Investors often see research showing some kind of relationship between two variables. The nature of the relationship may not be clearly stated, so there is just the vague sense that these two things go together.
Take a look at this example, chosen because readers are unlikely to have an opinion before seeing the data. It is drawn from the very interesting and useful database at NationMaster, where one can look at a wide range of indicators, discover correlations and look at scatter plots.
Without any preconceived notion, would we expect to see a relationship, by country, between research activity and divorce rates?
In the example we suggest, there is an extremely strong correlation, r-squared of .83, meaning that 83% of the variation in one characteristic is "explained" by the other. The relationship is between the proportion of a country's research and development personnel and the divorce rate. Since we are not attempting to do a complete course in causal modeling in this brief article, let us just consider three basic possibilities:
- R&D personnel are more likely to get divorced.
- Getting divorced drives people into the research field.
- Some other (unspecified) variable causes both of the effects -- something that is called a spurious relationship.
While the conclusion is open to discussion, it seems likely that this apparent relationship is an example of the spurious type. There is probably something about economic development that involves both more research and a different social structure. Examining this would involve controlling for the possible cause and seeing if the original relationship disappears.

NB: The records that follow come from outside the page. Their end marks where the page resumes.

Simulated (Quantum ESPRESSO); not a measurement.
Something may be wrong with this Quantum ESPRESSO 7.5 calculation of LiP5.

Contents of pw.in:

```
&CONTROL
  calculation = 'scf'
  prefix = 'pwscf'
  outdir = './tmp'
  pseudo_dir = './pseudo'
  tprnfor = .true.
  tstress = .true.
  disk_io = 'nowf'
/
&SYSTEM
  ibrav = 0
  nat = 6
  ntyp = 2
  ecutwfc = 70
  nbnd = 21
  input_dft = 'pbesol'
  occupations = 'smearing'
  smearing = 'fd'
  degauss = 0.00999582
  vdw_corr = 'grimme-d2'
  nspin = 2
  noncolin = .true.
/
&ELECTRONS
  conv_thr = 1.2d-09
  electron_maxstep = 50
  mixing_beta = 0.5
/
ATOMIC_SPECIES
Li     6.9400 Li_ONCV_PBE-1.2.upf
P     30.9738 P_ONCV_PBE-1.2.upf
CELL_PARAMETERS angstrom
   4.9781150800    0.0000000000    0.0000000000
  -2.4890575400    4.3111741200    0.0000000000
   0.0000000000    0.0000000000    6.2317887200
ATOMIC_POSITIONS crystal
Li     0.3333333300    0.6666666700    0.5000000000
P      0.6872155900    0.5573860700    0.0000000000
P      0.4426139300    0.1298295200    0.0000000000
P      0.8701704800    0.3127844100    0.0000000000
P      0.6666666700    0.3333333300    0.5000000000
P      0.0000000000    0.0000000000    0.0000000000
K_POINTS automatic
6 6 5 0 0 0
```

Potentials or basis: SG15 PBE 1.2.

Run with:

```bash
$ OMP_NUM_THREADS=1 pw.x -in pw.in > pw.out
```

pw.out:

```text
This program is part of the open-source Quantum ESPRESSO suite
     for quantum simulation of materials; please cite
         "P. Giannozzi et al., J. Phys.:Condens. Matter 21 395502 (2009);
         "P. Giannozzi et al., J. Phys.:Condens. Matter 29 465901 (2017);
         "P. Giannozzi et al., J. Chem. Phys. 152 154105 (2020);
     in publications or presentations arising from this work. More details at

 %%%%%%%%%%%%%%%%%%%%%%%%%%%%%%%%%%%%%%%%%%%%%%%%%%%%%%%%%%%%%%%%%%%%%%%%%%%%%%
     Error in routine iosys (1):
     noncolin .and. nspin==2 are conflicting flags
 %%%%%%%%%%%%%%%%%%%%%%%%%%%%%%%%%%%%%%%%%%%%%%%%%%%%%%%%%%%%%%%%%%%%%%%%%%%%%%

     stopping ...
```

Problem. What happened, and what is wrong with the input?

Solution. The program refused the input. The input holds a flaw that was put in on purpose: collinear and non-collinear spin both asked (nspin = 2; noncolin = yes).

The wonderful NationMaster site permits a glimpse into a third variable on the two-dimensional chart. One can look at the relationship showing the flags of the various countries (where one might infer possible religious and social differences affecting divorce, or population, or land area, or GDP.
This sort of open-minded thinking is very helpful in interpreting apparent bi-variate relationships. Here are some examples:
- The widely-publicized relationship between President Bush's electoral prospects in 2004 and the stock market. Many suggested that the market "wanted" a Bush victory. We suspect (but cannot prove with available data) that this was a spurious relationship -- both caused by perceived economic prospects.
- Housing markets and recessions. There are so few cases that statistical analysis is more like data-fitting of a few points, but once again, it seems spurious.
- Yield curve inversion and recessions. Once again, this seems spurious. Both the recession chances and the yield inversion usually occur when there seems to be good reason to suspect falling inflation rates, usually associated with declining economic growth.
Once one understands the causal factors in the relationship, it is possible to think more clearly about what it all means. To take one example, the long-term bond "conundrum" may relate more to foreign reinvestment and/or the yen carry trade, than the typical indicator of economic weakness.
It is always difficult to infer causality, particularly in examples like those we offer, the total number of instances is very small. The possibility of a third variable, creating a spurious relationship, should always be part of the analysis. Any research report that does not mention this possibility, or consider causality as well as the data, is immediately open to question.